Haslam broadband plan offers $45M in grants

1/27/2017

More rural Tennesseans will have access to reliable broadband services with public investment, “deregulation” and consumer education, Gov. Bill Haslam said in introducing the latest plank of his legislative agenda. “Unfortunately today, too many of our citizens are without broadband access. In fact 34 percent of our rural residents do not have broadband access at recognized minimum standards,” Haslam said at Cane Ridge High School in Antioch.

Haslam spokeswoman Jennifer Donnals said the 34 percent figure represents about 725,000 people.

The announcement of the plan, officially known as the “Tennessee Broadband Accessibility Act,” comes after more than a year of meeting with state leaders and “stakeholders,” Haslam said. Expanding broadband is not new to Tennessee or other rural states, and has been hotly debated in the past. Competition is a key facet of that discussion; it is typically less expensive for any provider to bring services to a heavily populated metropolitan area than to rural communities. That means there is more competition in places like Nashville than in many counties throughout East Tennessee.

The goal of the act is to get access to everyone, but Haslam didn’t give specific details on the precise anticipated increase in access to broadband.
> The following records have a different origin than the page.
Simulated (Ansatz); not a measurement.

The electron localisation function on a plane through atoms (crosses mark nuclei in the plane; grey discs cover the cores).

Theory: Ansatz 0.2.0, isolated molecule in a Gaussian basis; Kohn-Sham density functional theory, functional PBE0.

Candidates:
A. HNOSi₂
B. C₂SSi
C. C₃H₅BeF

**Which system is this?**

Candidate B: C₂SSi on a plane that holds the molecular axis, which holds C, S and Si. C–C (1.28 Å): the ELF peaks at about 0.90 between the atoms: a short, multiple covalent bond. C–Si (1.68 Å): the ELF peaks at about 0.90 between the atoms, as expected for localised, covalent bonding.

Haslam’s investment portion of his plan aims to help ease the cost of expanding in this markets. The plan will provide $45 million over three years in grants and tax credits for service providers. Specifically Haslam is proposing $30 million in grant money aimed at encouraging deployment to “underserved” areas, and $15 million in tax credits for providers to purchase “broadband specifics.”

In this case, deregulation means allowing electrical cooperatives to provide broadband, something they are currently banned from doing. Many of these cooperatives are already operating in these underserved communities, which could speed up deployment, according to the announcement.

“Our electrical cooperatives serve nearly two-and-a-half million Tennesseans and they’re uniquely situated to provide broadband service universally throughout their service territories,” Haslam said.

Municipal electrical systems will also be able to partner with these co-ops on any broadband projects, Donnals said.

None of the expansions matter if citizens don’t know how to use the technology, Haslam said, noting the importance of education.

The plan will provide grant funding opportunities to local libraries to help our residents improve their digital literacy skills and to learn about the benefits of broadband,” Haslam said.

Sen. Majority Leader Mark Norris said the Tennessee Advisory Commission on Intergovernmental Relations, a state entity that in part regulates telecommunications and broadband access, will approve Thursday afternoon a final report on “Broadband Internet Deployment, Availability, and Adoption in Tennessee.”

Haslam and Norris said the governor’s legislative package and TACIR’s plan will work in conjunction to achieve the goal of greater access.

In general, the fact Norris — along with Tennessee Department of Economic and Community Development Commissioner Randy Boyd and Tennessee Department of Education Commissioner Candice McQueen — attended the unveiling of this plan could mean its prospects of passing in the legislature are high. Other legislation to expand broadband, including one filed by likely gubernatorial candidate Sen. Mark Green, indicate the issue is clearly one lawmakers recognize as something that should be addressed.

It remains to be seen how private providers react to the plan, though. A statement Thursday morning from Joelle Phillips, president of AT&T Tennessee, thanked the governor for the plan but gave no indication as to whether the massive telecommunications company will back the proposal.

“With billions invested in our Tennessee networks, we are encouraged by the governor’s recognition of the work being done by private industry and are also pleased to see the conversation shift toward a more comprehensive approach to encourage continued and accelerated rural broadband deployment, adoption and digital literacy. We look forward to examining the proposed language,” Phillips said in an emailed statement.

A representative from Google did not immediately respond to a request for comment. A Comcast spokesman declined comment, referring a reporter to the Tennessee Cable Telecommunications Association.

TCTA President Amy Martin said she supports the governor’s desire to expand broadband and appreciates the dialogue on the bill from his office in the past months. But it’s still too early to say whether her organization will support the specific proposal.

“We hope that we can ultimately support it, but until we see the legislation I can’t make a comment on that,” Martin said in a phone interview.

David Callis, executive vice president and general manager of the Tennessee Electric Cooperative Association, seemed to share a similar sentiment. In an emailed statement he also thanked Haslam for paying attention to increasing access and specifically to cooperatives.

“The Tennessee Broadband Accessibility Act acknowledges the unique role electric co-ops can play in expanding access to broadband,” Callis said. “We are honored that the governor recognizes the deep roots co-ops have in rural and suburban Tennessee, and we look forward to working with the members of the 110th General Assembly to expand connectivity and opportunity.”

The governor has yet to officially file his legislation, which is fairly standard at this early point in the legislative session. It’s also typical for any such legislation to change, at times substantially, before it has a chance of receiving enough legislative support.

Haslam could provide more details about the plan when he delivers his State of the State address Monday.